Since school is about to
start all around the country, I want to talk about one of my favorite
educational concepts, the zone of proximal development (ZPD). Developed by
Soviet psychologist and educator Vygotsky, the idea is that if you give a
students work that’s too easy, they’re not going to learn that much. If you
give them work that’s too hard, they will be frustrated and unable to learn
that much. But if you find precisely the next step they need to take in the
learning process and you give them a
little help, they will learn rapidly. This is the art of good teaching,
much of which has been lost in the current curriculum which emphasizes the
teaching of standards rather than students. Standards may work fine in schools
where nearly all students are at grade level, as in the suburbs, but where numbers
of students are behind, standards are worse than useless. Teachers need to
understand where each student is in their learning and help them take the next
step, challenge them without frustrating them.

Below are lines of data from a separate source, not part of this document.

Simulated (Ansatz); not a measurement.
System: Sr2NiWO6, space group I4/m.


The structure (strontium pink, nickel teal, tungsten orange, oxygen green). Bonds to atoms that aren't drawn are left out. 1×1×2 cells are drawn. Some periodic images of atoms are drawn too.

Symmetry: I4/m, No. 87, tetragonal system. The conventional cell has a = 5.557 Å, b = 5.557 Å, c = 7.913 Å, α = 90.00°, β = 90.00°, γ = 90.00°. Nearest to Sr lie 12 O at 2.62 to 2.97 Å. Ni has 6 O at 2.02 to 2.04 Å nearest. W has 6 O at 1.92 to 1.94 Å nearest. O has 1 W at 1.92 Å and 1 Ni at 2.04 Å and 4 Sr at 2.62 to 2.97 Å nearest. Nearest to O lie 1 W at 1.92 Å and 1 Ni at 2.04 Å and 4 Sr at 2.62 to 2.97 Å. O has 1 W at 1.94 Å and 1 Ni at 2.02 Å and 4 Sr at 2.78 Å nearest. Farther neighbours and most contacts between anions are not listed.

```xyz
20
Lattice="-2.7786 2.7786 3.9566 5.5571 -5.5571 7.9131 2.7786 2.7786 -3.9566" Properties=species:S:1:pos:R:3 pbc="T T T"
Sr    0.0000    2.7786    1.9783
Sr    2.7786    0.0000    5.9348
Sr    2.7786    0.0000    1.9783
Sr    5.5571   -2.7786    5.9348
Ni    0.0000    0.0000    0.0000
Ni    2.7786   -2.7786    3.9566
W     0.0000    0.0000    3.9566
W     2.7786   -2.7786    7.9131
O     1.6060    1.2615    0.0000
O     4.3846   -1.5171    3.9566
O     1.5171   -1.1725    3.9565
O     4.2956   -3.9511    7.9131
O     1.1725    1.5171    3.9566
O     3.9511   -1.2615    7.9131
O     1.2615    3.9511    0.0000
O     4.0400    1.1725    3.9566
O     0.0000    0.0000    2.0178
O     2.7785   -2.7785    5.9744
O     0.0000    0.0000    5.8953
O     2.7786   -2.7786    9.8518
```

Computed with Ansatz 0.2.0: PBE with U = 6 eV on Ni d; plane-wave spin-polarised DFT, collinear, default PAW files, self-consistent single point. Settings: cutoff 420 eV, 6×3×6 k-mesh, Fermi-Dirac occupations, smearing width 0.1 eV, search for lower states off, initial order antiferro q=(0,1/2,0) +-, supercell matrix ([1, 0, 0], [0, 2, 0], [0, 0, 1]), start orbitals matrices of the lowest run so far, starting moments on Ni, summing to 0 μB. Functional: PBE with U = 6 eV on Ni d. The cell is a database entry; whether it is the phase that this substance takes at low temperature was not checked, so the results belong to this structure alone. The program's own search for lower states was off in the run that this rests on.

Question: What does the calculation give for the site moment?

A similar dialectic happens
in the realm of political organizing. If you call for people to man the
barricades in Revolutionary struggle the way many of us did back in the
seventies, you are too far ahead of the people and they won’t listen. If you
call for maintaining the status quo with only tiny, mostly rhetorical tweaks,
people will not follow you because they already experience the downside of the
status quo, where conditions for most families are actually getting worse. But
if you can put forward a program that challenges them to fight for what they
need and want, they will follow, and I think this is why Bernie Sanders has
been having so much success.
One example from my own
experience: some months ago, I started a blog called Reparations Fund which
advocated for substantial reparations for Black families for their treatment
under slavery and subsequent discrimination. While many people agreed that this
was necessary, they also thought it was pie in the sky, way too unlikely to
ever command sizable support among the people in general. Then, after reading
the Ta-Nehisi Coates
article in the Atlantic “The Case forReparations,” I began to realize that with Bernie Sanders talking about
breaking up the big banks, we could reframe the demand. Coates argues that bank
redlining after World War II has been a significant factor in producing the
wealth gap between Black and white families, which is now 1 to 13. So, it
occurred to me that if we talked about the big banks providing reparations for
the damage they did to the Black community with their redlining, people might
respond more favorably. So far, that has been the case.
The effectiveness of Bernie Sanders and
his program is in part based on his insight into just what the next steps are
for people: under Obama we got ACA, but what we need is single payer. For young
people, college has become unaffordable; let’s make the state universities
free, the way they are in Europe. In each of the policy areas Sanders addresses
from income inequality, campaign finance reform, to racial justice, he advocates
the next step which will move the country forward.
Some are dissatisfied that he hasn’t taken
on the Military Financial Complex (there’s no industry any more), support for
the Palestinian cause, or open borders. As much as we would love for these
issues to be addressed, it is Sander’s judgement that these issues are not yet
the next steps. He also inherently understands that taking on both the military
and the financial sector at once would most likely trigger a reaction from that complex that
would prevent him from taking office by any means necessary.